RU2084327C1 - Method of and device for machining of parts in fluidized abrasive - Google Patents

Abstract

FIELD: mechanical engineering and other industries; finishing of parts such as bearing races, axles, bushings. SUBSTANCE: in known method of machining of parts in fluidized abrasive air stream is delivered to surface to be machined under action of which abrasive particles act onto part surface air stream is divided into separate streams which are uniformly distributed around the part and are directed to surface to be machined at angle equal to angle of cutting of abrasive grains. Device has housing and working chamber with holes to let in air stream and layer of abrasive particles. Part to be machined is installed in working chamber which has circular shape and is formed by surface of machined part and inner cylindrical groove of ring installed in housing. Ring has holes uniformly spaced over circumference which communicate working chamber with ring groove of housing intended for delivery of compressed air. Slots are arranged at angle relative to radial direction. EFFECT: increase machining capacity , simplified design of processing equipment. 2 cl, 3 dwg

Description

 The invention relates to finishing methods for processing parts such as rings of bearings, axles, bushings with a free abrasive and can be used in mechanical engineering, instrumentation and other sectors of the economy.

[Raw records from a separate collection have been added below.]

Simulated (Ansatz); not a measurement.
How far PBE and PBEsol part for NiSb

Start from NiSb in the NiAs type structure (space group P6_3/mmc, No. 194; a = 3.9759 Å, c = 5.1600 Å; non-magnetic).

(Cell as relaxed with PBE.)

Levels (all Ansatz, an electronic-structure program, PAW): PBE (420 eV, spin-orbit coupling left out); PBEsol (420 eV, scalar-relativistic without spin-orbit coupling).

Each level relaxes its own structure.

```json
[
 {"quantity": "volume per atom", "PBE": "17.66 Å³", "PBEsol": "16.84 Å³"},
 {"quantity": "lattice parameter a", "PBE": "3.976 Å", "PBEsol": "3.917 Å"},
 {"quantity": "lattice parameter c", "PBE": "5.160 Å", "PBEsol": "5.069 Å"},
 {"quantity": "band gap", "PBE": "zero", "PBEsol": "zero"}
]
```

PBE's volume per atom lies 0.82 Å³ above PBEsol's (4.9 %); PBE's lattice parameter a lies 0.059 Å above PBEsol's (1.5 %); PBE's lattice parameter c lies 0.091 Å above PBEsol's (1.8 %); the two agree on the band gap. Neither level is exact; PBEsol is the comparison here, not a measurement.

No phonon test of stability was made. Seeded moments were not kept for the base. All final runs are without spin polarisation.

 A known method of processing parts with a free abrasive [1] in which the rotatable workpiece is placed in a fluidized bed of a free abrasive, which is mounted due to the impeller installed in the chamber and kinematically connected with the drive of the part.

 The disadvantage of this method is the uneven removal of material over the entire machined surface and the complexity of the regulation of technological processing parameters.

Device for processing parts in a fluidized abrasive, in which the workpiece is exposed to a stream coming through inclined channels made in a cone-shaped chamber [2]
The disadvantage of this device is the limited technological capabilities due to the low speed and irrationality of the angle of impact of the grains under the influence of air flow on the treated surface, as a result of which high processing productivity is not ensured.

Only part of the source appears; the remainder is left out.